Cable television carrier Videotron Ltd. will spend $18 million over the next 15 months to upgrade its network in central Quebec. Increasing the network bandwidth – which Videotron is also doing in the Quebec City area – will help the company offer new services that it will need to compete more and more directly with Bell Canada, the incumbent telephone carrier.
Videotron, a subsidiary of Quebecor Media Inc., said the network modernization will increase bandwidth from 480 megahertz to 860 megahertz in Sherbrooke, Granby, Victoriaville, Trois-Rivières and neighbouring towns. The latest upgrades come on top of improvements that added fibre-optic capacity to Videotron’s coaxial cable infrastructure in the region and created a two-way network.
Videotron spokeswoman Isabelle Dessureault said the modernization will take network capacity in the region from lagging behind Videotron’s network in the Montreal area to exceeding the 750-MHz capacity of the Montreal-area network. The company announced a similar upgrade to its network in the Quebec City area last summer, she added.
Videotron said the upgrades will give it capacity for 800 digital television channels or 126 high-definition channels.
Jon Arnold, an independent telecommunications analyst in Toronto, said Videotron needs the increased capacity to offer new video services that will help it respond as Bell Canada launches Internet Protocol television (IPTV) and other video offerings in direct competition with the cable carrier.
Videotron already offers video on demand service, which in recent weeks included coverage of the 2006 Winter Olympics.
Videotron has been quite successful with voice over IP (VOIP) telephone service offerings in the Montreal and Quebec City areas, Arnold commented. Videotron says it now has more than 163,000 VOIP subscribers. But Arnold said Videotron is succeeding in the voice market by offering significantly lower prices than Bell, and “you have to wonder, can they possibly be making money with this.”
Meanwhile Bell has taken a low-key approach to offering VOIP services of its own, said Arnold. He argued that the real battleground between the companies will be video services, and that by improving its network Videotron is preparing for the inevitable day when Bell responds to its VOIP inroads by coming after Videotron on its home turf – the video market.
“Now it’s Bell’s turn,” he said, “and Bell is not going to come back at them with low-priced VOIP. They’re going to come at them with IPTV.”

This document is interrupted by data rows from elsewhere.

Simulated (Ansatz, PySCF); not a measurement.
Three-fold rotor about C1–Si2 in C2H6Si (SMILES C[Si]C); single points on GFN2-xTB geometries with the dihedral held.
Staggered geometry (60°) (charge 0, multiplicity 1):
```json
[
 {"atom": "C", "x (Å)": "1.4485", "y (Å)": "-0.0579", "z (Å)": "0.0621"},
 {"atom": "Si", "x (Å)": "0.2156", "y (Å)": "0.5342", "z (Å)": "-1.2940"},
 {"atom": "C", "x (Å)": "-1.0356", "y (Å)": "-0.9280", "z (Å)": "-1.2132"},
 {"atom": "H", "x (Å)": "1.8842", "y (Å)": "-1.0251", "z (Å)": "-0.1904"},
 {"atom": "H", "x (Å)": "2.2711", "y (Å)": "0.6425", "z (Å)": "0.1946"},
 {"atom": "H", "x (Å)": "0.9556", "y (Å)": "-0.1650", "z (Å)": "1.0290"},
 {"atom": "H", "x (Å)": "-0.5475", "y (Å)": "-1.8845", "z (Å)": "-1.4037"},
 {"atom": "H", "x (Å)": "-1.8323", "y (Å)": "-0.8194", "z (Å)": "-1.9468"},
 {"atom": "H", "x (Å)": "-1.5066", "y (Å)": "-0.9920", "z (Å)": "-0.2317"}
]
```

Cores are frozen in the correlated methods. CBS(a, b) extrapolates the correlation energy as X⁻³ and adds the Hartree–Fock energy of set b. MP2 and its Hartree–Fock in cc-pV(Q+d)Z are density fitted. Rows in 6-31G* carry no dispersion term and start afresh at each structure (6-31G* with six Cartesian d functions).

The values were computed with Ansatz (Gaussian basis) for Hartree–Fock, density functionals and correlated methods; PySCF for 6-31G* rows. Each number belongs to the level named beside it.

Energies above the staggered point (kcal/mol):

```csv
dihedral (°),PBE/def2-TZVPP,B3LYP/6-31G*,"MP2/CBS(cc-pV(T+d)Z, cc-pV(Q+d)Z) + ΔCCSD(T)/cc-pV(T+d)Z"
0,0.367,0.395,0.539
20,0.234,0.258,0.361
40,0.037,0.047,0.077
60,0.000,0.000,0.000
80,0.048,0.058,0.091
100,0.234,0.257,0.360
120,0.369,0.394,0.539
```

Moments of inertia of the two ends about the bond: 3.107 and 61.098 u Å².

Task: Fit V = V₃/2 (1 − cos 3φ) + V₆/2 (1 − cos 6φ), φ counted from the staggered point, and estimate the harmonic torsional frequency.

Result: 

Videotron has not yet launched VOIP services in the Eastern Townships area, and will wait to do so until the network upgrades are completed, Dessureault said. That is not because VOIP requires the added bandwidth, but because the upgrades will require a series of planned service interruptions, about one day in duration, and Videotron doesn’t want to interrupt phone service. “We think that people can tolerate having their cable TV or their Internet off for a day, but not their telephony,” said Dessureault.
Videotron also recently launched a new high-speed Internet access service called Extreme Plus, which provides a 16-megabit-per-second connection for $79.95 per month. Dessureault said it is the only Canadian cable carrier offering that fast a residential speed throughout its service area, though some other carriers offer comparable speeds in limited areas.